Carlos Eduardo Mora Gonzalez stood accused of participating in the "logistics" of the attack and of driving the vehicle used to deliver the gun to the 15-year-old suspected shooter, who is already in custody.
Uribe, a 39-year-old conservative senator, was shot twice in the head and once in the leg while giving a speech in a park on June 7 in western Bogota.
He remains in critical condition but doctors said Wednesday he was showing signs of improvement.
The attack stunned Colombia and raised fears of a return to the country's bloody past of political, cartel and paramilitary violence.

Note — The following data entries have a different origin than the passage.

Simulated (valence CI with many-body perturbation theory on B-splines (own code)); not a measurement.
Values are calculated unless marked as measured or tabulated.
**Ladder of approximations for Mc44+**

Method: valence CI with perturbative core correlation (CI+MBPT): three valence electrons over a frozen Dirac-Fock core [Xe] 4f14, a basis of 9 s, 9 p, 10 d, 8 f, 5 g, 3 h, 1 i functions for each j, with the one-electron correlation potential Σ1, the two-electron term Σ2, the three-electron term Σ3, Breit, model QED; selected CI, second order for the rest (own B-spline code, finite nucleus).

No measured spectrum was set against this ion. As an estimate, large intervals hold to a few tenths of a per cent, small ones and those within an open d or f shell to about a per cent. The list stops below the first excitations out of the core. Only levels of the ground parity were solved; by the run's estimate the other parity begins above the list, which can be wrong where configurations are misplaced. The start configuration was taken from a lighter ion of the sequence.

The alleged shooter, who was captured near the scene by Uribe's bodyguards after himself being shot and injured in the leg, said he acted "for money, for my family."
At his arraignment this week, however, he pleaded not guilty to the attack.
Mora Gonzalez is accused of carrying out a "reconnaissance" mission in the working-class Fontibon neighborhood two days before the attack.
Besides attempted murder, he has been charged with "using minors in the commission of crimes" and of weapons possession.
He was remanded in custody.
Prosecutors say that on the day of the attack he was in the car which delivered the 9mm Glock used in the attack to the gunman.
A source close to the case told AFP he was the driver of the vehicle.
The teen, whose identity has been withheld because of his age, got into the car and changed his clothes, according to investigators.
- Family with tragic history -
Uribe is a member of the Democratic Center party of former right-wing president Alvaro Uribe. The two men are not related.
Miguel Uribe is the son of Diana Turbay, a famed journalist who was killed after being kidnapped by Pablo Escobar's Medellin Cartel, and grandson of Julio Cesar Turbay, who led Colombia from 1978 to 1982.
The authorities believe the 15-year-old shooter was a hired gun, but it is not yet known who ordered the hit.
If convicted he faces up to eight years in prison, in keeping with sentencing rules for minors.
Uribe's lawyers claim that his repeated requests for increased security were ignored.
Colombia is experiencing its biggest security crisis in a decade.
On Tuesday, the country was rocked by a string of 24 coordinated bomb and gun attacks that killed at least seven people across the southwest, where government forces are fighting FARC dissidents.
Uribe has been a strong critic of Colombia's first left-wing president, Gustavo Petro, who sought in vain to make peace with the country's various remaining armed groups.
In recent months, Petro, a former left-wing guerrilla, has been accused of dialling up the political temperature by labelling his right-wing opponents "Nazis."
Petro has speculated the shooting was ordered by an international "mafia" or by dissident members of the defunct FARC guerrilla group who refused a 2016 peace deal.